Daniel Cohn-Bendit on the Turnout Problem 'The European Parliament Isn't Even Discussed'
Leading European politician Daniel Cohn-Bendit, a dual citizen of Germany and France, argues in an interview that national political leaders are responsible for the miserable turnout in last week's election. The Green Party veteran says its time to create a real European election.
SPIEGEL ONLINE: Many environmentalist parties gained seats in the European Parliament elections. France's Green Party, for whom you were a candidate this time, scored over 16 percent of the vote and has become France's second-biggest party in the European Parliament -- at least by a hair.
Cohn-Bendit: We have become greener, but not green enough. Nevertheless, more Europeans than ever before now like our proposals for the environmental restructuring of our society. That is a reason for hope.
SPIEGEL ONLINE: But you can only implement your ideas if you are part of a government. Are there French-German opportunities for a renaissance of Social Democrats and Greens, in Germany's autumn election, for example? Would it be possible to achieve that by working together with the Left Party or with the business-friendly Free Democratic Party (FDP)?
Cohn-Bendit: That's not the question right now. Anyone who allows themselves to get sucked into such tactical little games today has already lost. Our approach needs to be much broader.
SPIEGEL ONLINE: And how?
SPIEGEL ONLINE: At the moment, every indication suggests the parties will be able to form a majority.
Cohn-Bendit: Then that is just the way it will be. Amen. But then (German CDU Chancellor) Angela Merkel and (FDP head) Guido Westerwelle will have to show whether they can run the government. And they will not succeed. Many people either know this or feel this way already. That is why, I believe, there is considerable distrust in the country of the team of conservatives and their neoliberal vemicular appendix. For that reason, I think it's anything but certain that this pair will gain a majority.
SPIEGEL ONLINE: And then?
Cohn-Bendit: Then all political parties will have to consider what combination of parties can get us out of the crisis.

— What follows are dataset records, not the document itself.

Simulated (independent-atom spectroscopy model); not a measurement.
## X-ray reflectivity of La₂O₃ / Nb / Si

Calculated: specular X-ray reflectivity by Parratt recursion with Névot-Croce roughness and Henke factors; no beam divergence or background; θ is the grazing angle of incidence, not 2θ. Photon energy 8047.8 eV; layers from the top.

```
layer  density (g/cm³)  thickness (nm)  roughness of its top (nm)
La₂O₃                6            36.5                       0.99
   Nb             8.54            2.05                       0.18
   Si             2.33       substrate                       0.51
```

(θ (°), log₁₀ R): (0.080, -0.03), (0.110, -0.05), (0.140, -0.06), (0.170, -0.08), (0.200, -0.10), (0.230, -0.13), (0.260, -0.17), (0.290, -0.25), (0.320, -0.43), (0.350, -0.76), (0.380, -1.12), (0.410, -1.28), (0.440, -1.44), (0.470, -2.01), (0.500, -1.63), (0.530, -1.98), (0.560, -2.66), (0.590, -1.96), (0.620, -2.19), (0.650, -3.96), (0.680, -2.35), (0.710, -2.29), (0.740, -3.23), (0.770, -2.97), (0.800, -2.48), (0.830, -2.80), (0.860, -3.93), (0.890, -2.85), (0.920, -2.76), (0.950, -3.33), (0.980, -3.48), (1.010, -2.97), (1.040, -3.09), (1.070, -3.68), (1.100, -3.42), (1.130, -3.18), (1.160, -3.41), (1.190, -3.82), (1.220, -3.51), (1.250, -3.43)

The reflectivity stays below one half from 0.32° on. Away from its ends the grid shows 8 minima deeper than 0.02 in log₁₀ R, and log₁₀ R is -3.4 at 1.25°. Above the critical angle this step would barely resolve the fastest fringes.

SPIEGEL ONLINE: Could a coalition government of Merkel's conservatives and the Greens then come into play?
Cohn-Bendit: All will have to consider everything -- and I mean all. The situation will be very complex. In order not to lose their orientation, people will have to make decisions based on their own political content and they must ask themselves whether the possible alliances make sense in terms of content.
SPIEGEL ONLINE: Simply stated
Cohn-Bendit: Simply stated, with what party do I want to implement my political program?
SPIEGEL ONLINE: And if a partnership with Angela Merkel's Christian Democrats makes sense
Cohn-Bendit: then we will do so. Anything else would be nonsense. I don't really believe it will happen, but if it turns out that such a coalition would not only be mathematically possible, but that it would also be politically viable, then of course we would do it.
SPIEGEL ONLINE: Wouldn't you be breaking a Green Party taboo by doing so?
Cohn-Bendit: Come off it. After September's election, nothing will be the same as it was before. The dream is over. The phantom of the Left Party as a third force in politics, for example, will be over -- and some other things will come uncoiled
SPIEGEL ONLINE: Are you thinking of the Social Democrats?
Cohn-Bendit: Of the SPD of yesterday and yesteryear. The old social democratic model has played itself out. And you don't only see that in Germany. The Socialist Party in France, the Partito Democratico in Italy -- today they are lifeless structures that have no perspectives in society. They have no future. The socialists and social democrats in Europe who are still lively must finally start thinking and talking openly about society -- and not about themselves. They need to suggest alternatives, take risks. It's high time. Otherwise they will lose their party base.
SPIEGEL ONLINE: That appears to be stripping all parties of their base -- at least if you take a look at the results of the European elections.
Cohn-Bendit: Europe is in a process of transformation. In the East, the new political structures are still standing on thin legs -- but that has nothing to do with the EU, but rather with their own history. And here in the West, the media view of Europe reduces it to a kiss between Nicolas Sarkozy and Merkel. It presents Europe as an intergovernmental body and the European Parliament isn't even discussed. But politicians want things to stay that way just as much so that they don't lose their spotlight. Then the same politicians believe that they can campaign for just 14 days (in the European election) and that masses will turn out and vote. Because that doesn't work, they complain about perpetually shrinking voter turnout. But that is unacceptable. In France, our Green Party has conducted a seven-month long campaign, we have explained our plans and what should be decided in parliament
SPIEGEL ONLINE: But not even half of those eligible to vote bothered to turn out. Clearly those efforts weren't enough.
Cohn-Bendit: No, we need to liberate the European elections from their national constraints, we need to Europeanize them. That's why the Green Party is calling for at list some of the parliamentarians to come from a common, Europe-wide list of leading candidates. That would create a European political discussion. We cannot continue with these small-minded, provincial battles and call them European elections. And whoever forms the majority in parliament should also be able to determine who becomes president of the European Commission. It's just a shame
SPIEGEL ONLINE: A shame? You fear that won't happen?
Cohn-Bendit: On the contrary. I am certain that, in five years, the top people in the European Parliament will be elected Europe-wide on transnational candidate lists. It's just a shame that I won't be there to be a part of it. I've spent my life campaigning for it. When it finally happens, I will likely be too old and no longer there to experience it.
Interview conducted by Hans-Jürgen Schlamp in Brussels.